Parsing XML with no closing tags in Java

2019-12-16 18:31发布

问题:

I am having trouble parsing an XML with no closing tag. Please see snippet of the xml below.

I have tried SAX and also StAX Parser they both need a properly formatted XML with closing tag XXYY....as you can see below the XML format is a little bit different... Please help me if there is any API out there that can help me parse this or if SAX/StAX can help me achieve what I want.... :(

<Employees>
 <Employee>
  <Detail>
    <Date>2018014
    <Name>XXYY
    <Age>0
    <LANGUAGE>ENG
    <Manager>
    <MName>YYXX
    <MID>5959
    </Manager>
    <EmployeeID>1234
  </Detail>
 </Employee>
</Employees>

回答1:

You could "fix" the XML by adding all the missing end-tags.

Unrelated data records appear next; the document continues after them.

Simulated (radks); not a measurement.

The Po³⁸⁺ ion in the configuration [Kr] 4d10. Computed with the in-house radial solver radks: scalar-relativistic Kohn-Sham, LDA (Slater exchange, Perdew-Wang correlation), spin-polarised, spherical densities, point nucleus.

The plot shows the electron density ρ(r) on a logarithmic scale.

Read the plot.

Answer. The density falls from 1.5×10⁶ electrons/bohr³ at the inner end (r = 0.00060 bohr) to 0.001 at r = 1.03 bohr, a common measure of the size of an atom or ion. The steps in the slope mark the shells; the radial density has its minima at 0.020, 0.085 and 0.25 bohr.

Any start-tag that contains text after the tag, on the same line, could be fixed by adding an end-tag at the end of the line.

The rule of "contains text" ensures that e.g. the <Manager> tag doesn't get ended, since that is actually ended 3 lines down.

Example working code:

// Load file into memory
String xml = new String(Files.readAllBytes(Paths.get("test.xml")), StandardCharsets.UTF_8);

// Apply magic to add missing end-tags
xml = xml.replaceAll("(?m)^(\\s*)<(\\w+)>([^<]+)$", "$1<$2>$3</$2>");

// Parse then print the XML, to ensure there are no errors
Document document = DocumentBuilderFactory.newInstance().newDocumentBuilder()
                                          .parse(new InputSource(new StringReader(xml)));
TransformerFactory.newInstance().newTransformer()
                  .transform(new DOMSource(document), new StreamResult(System.out));


回答2:

That appears to be SGML not XML. I've answered a newer question (for Javascript/node.js, but relevant to Java as well) detailing how to use the OpenSP SGML software to create XML from SGML.